Tuesday, January 28, 2020
Simon Balto

Simon Balto, Assistant Professor of History and African American Studies, has earned a highly competitive and prestigious National Endowment for the Humanities (NEH) Fellowship to enable him to pursue his research. Professor Balto is among just 99 NEH Fellowship recipients nationwide for the 2020-21 cycle, and one of only two from the state of Iowa.

NEH Fellowships are granted to individual scholars pursuing projects that embody exceptional research, rigorous analysis, and clear writing. The fellowships provide $60,000 to give the recipients time to conduct research or to produce books, monographs, peer-reviewed articles, e-books, digital materials, translations with annotations or a critical apparatus, or critical editions resulting from previous research.

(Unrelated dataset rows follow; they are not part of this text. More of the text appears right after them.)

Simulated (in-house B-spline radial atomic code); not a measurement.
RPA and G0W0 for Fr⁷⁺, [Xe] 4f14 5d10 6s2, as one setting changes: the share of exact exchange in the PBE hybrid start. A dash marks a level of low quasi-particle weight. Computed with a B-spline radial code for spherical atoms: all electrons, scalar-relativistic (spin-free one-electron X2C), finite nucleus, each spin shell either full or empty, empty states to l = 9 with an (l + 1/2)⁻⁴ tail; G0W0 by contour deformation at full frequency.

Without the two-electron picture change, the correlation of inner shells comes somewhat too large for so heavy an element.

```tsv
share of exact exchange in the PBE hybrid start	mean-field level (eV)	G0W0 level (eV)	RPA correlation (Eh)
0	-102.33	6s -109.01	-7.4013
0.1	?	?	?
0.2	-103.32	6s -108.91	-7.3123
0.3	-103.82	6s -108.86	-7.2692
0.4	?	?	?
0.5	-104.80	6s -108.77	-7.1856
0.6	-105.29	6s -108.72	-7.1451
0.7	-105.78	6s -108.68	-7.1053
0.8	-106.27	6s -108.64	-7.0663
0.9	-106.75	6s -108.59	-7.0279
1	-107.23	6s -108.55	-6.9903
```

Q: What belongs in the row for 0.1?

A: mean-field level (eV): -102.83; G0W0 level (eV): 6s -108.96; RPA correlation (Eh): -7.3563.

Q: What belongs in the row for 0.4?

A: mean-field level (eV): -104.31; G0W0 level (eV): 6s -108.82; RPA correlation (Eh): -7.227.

Simon Balto: Racial Framing: Blackfaced Criminals in Jim Crow America

Professor Balto's project is a book on the practice and implications of Jim Crow-era criminal minstrelsy, or white criminals donning blackface before committing crimes. He describes his research:

"The controversy over early-2019 revelations that Virginia politicians had donned blackface in their college years has generated a resurgence of interest in the history and currency of blackface minstrelsy in the United States. In op-ed pages like the New York Times and the Wall Street Journal, nighttime news reports on MSNBC and CNN, and podcasts such as BackStory and NPR’s Codeswitch, scholars, journalists, and other commentators have tried to make sense of this phenomenon and its place in American life. At the root of these discussions has been a recognition of blackface as a complex and disturbing practice—steeped in racist mythology, beloved by white audiences, despised by black publics, stubbornly present in nineteenth- and twentieth-century American culture, and still informing American culture and racial perceptions to this day.

"And yet there is a whole other layer to the history of blackface that has been overlooked both in contemporary conversations about blackface and in all of the established literature on it. During the late nineteenth century and persisting well into the middle of the twentieth, at least hundreds (more likely, thousands) of white criminals drew from the blackface traditions that stage actors, composers, playwrights, and cultural marketers had forged, donning blackface before going out to commit crimes and, in the process, framing black people for them. They made use of a range of items from the blackface minstrels’ visual toolbox, including burnt cork, greasepaint, and field hand overalls. Some of them used gum, cotton, and other materials that could be used to widen the appearance of noses, enlarge cheeks, or make lips more prominent. In this process, they labored to present themselves as black criminals to divert attention from their own white crimes, which included all manner of offense, from murder to robbery to rape, and transcended region across the country. 

"Racial Framing: Blackfaced Criminals in Jim Crow America, explores this history in detail for the first time. It is a crucial history that reveals a great deal about culture, race, crime, and violence in America."

Professor Balto teaches, researches, and writes about African American history in the United States. His first book, Occupied Territory: Policing Black Chicago from Red Summer to Black Power (University of North Carolina Press, 2019), explores the development of a police system in Chicago’s Black neighborhoods that over the course of the mid-twentieth century became simultaneously brutally repressive and neglectful. His writing has also appeared in TIME magazine, The Washington Post, The Progressive, the Journal of African American History, Labor, and numerous other popular and scholarly outlets.